However, if no channel state information (CSI) is available at the transmitter, we can assume that the channel components are equally probable. In this case, we consider that power is equally divided among the transmitting antennas, which implies ${\mathbf{R}}_{xx}={\mathbf{I}}_{M_T}$. The capacity in such a case is then given by [11,45]

$$C={log}_2\left[det\left({\mathbf{I}}_{M_R}+\frac{E_S}{M_T{N}_0}{\mathbf{H}}^H\mathbf{H}\right)\right].$$

(2)

Note that Equation (2) can be outperformed if the channel information is available at the transmitter (leading to a coding gain). However, Equation (2) is the maximum diversity capacity without channel knowledge at the transmitter. Furthermore, if $M_T=M_R=1$, Equation (2) represents the Shannon capacity for SISO systems [11].

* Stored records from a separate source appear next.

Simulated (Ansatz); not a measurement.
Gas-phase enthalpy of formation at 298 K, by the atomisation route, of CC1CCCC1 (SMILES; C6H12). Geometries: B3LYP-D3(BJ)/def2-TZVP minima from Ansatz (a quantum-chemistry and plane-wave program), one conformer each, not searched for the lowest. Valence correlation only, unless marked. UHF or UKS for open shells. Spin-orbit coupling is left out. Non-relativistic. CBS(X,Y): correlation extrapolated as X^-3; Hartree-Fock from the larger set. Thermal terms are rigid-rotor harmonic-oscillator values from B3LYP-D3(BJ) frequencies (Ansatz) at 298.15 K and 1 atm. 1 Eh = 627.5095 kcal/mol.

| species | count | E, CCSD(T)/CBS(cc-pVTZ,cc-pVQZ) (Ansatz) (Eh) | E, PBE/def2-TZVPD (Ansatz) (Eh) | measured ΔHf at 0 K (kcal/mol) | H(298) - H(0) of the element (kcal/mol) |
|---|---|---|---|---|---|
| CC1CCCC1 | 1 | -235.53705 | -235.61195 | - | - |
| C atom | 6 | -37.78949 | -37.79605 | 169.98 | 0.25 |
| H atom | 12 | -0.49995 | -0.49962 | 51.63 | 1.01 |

In order to increase capacity, the concepts of diversity [46], coding [47], and array [48] gains play key roles in MIMO systems. The array gain is the average increase in the signal-to-noise ratio (SNR) at the receiver that arises from the coherent combining effect of multiple antennas at the transmitter, receiver, or both. Multiple antenna systems require perfect channel knowledge at the transmitter, receiver, or both to achieve this array gain [48]. On the other hand, diversity gain is obtained by the provision of replicas of the transmitted signal at the receiver [46]. Diversity gain techniques are used to mitigate degradations in the error performance due to wireless fading channels (e.g., due to multipath). Since the probability that statistically independent fading channels simultaneously experience deep fading is insignificant, there are various ways of performing diversity gain and space diversity. To accomplish this, it is necessary to use sufficiently separated antennas in the array (by more than 10$\lambda$ on base stations and 2$\lambda$ to 5$\lambda$ on mobile devices [44]) to guarantee independent wireless channels. In contrast, coding gain is usually provided by temporal channel coding, e.g., convolutional and block codes [11].

Space–time code is a digital communication technique used to transmit multiple copies of a data stream via multiple antennas to compensate for fading and AWGN. At the receiver side, these multiple copies of the signal are received by one or more antennas, improving the communication reliability. Depending on the encoder algorithm at the transmitter, we can have different space–time codes. Space–time trellis codes (STTCs) combine modulation and trellis coding to transmit signals over a MIMO channel. Although STTCs provide both coding gain and diversity gain, the computational complexity is higher than other space–time codes, mainly in the receiver, where a Viterbi decoder is necessary [49]. Space–time block codes (STBCs) combine multiple symbols from a digital modulation, creating a block of symbols. The components of this block (i.e., matrix of symbols) are indexed by the transmitting antenna and the transmitting time. At the transmitter, STBC decoding is performed in linear processing. Another technique is the space–time labeling diversity (STLD), a variation of STBC that takes two bit-streams and outputs two pairs of symbols. Two symbols in each pair are transmitted by two transmit antennas in two time slots, which results in full-diversity and half-rate [50]. In addition, STLD only works with a limited number of transmit antennas.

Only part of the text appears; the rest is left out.